You know what I’d love to see this year? A board game about sneaking into a fortress as a ninja in feudal Japan.
Ah, if only that was happening.
Oh, shit! Wait! Not only is it happening, we’re getting two competing ones. Fight! Fight! Fight!
First up, let me introduce you to Ninjato from Z-Man games. That’s the board you can see above, but we can do one better than that. As is pretty common practice in board gaming, the rules have already been released online.
Since I am nosy to the point of being nothing more than a massive nose, I’ve had a look. It’s by far the simpler and more accessible of the two games, and it’s also a bit abstract. In short, all the players are ninjas out to score the most honour so they’ll become the honourable Invisible Sword of the honourable ruling house. Aren’t ninjas meant to be entirely dishonourable? SILENCE, is what this game would say if it could talk.
Anyway, the players are also competing so they won’t have to be the one who packs away the game. That’s actually in the manual, right there on page 10. My favourite bit in the manual, though, is in all capitals on page 4: “YOU INVADE HOUSES TO EARN TREASURE.” Yep, that sounds honourable alright.
On your turn you can either train at the dojo or get the wise sensei to teach you a skill, both of which aid your HOUSE INVASIONS, or you can use your turn to spend your hard-earned HOUSE INVASION TREASURE to bribe envoys or spread rumours, both of which increase your HOUSE INVASION. Sorry, I mean your honour.
Ninjato sounds interesting enough, but relatively simple games like this one have a habit of being a lot more interesting to play than they are to read about. As such, I’m currently far more pumped about AEG’s upcoming game Ninja: Legend of the Scorpion Clan.
Oof! That’s some box art, right there.
“Ninja features fast play, hidden movement, limited information, bluff and guile,” say AEG.

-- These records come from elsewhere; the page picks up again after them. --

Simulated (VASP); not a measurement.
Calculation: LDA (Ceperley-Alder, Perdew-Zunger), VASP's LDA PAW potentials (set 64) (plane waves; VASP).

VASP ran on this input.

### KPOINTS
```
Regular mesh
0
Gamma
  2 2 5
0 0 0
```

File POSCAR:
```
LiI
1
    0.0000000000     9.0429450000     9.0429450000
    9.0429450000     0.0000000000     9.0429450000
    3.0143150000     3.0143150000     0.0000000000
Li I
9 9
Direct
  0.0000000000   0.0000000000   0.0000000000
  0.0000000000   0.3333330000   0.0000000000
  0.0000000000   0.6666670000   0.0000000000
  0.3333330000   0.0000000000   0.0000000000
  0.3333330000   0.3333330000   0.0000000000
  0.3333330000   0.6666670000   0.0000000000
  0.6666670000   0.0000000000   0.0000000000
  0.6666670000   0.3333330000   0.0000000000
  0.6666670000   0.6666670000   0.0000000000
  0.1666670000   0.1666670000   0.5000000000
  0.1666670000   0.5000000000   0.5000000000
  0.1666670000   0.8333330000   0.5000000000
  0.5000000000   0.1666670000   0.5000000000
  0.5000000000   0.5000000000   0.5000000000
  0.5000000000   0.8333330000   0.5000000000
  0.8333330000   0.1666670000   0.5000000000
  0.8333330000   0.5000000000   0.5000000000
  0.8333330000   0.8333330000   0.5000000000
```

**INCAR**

“Holy shit,” says me. “Sign me up!”
No abstraction here. Just one long night, with one or two players controlling a ninja or two who descend on a fortress to accomplish a nefarious, randomised objective, and one or two players controlling the guards.
The ninjas are armed with climbing ropes, drugged sake, shurikens and more besides, but they also have the deadliest weapon of them all: the element of surprise. Urgh, that was awful. I’m sorry. The point is that it’s only once trace of a ninja is detected (you know, finding droppings, hearing their mating cries, etc.) that the guard players can start advancing through increasingly useful alarm levels.
The reason the guard player might have trouble finding the ninja is because of that whole “hidden movement” thing. What hidden movement means is that the ninja players won’t place their figures on the board, instead marking their progress using a miniaturised map of their own. Guards will have to wander around, searching for any trace of a ninja in a murderous game of hide and seek. Hidden movement is a mechanic that’s appeared in dozens of game prior to this one (first showing up in a game called Scotland Yard and most recently in gorgeous Jack the Ripper-hunting game Letters From Whitechapel), but that’s no reason to not be excited. This idea positively steals any game it appears in. It’s that good.
You want ANOTHER reason to be excited about Ninja: Legend of the Scorpion Clan?
Are you this demanding to your friends and family? OK, OK.
In a three player game, the third player gets to play a traitor on the guard team whose true loyalty lies with the Scorpion Clan. AEG have released almost no information about how this’ll work, except that the traitor can act either co-operatively or competitively against the ninja, and he’ll play very differently to either side. That has got to be great fun to play. Asymmetry in game design is like heat in a curry. It just makes things better.
You’d better believe we’ll be bringing you some reviews just as soon as these games hit the shelves. Almost certainly with Paul dressed as a ninja, trying to sneak down a crowded street.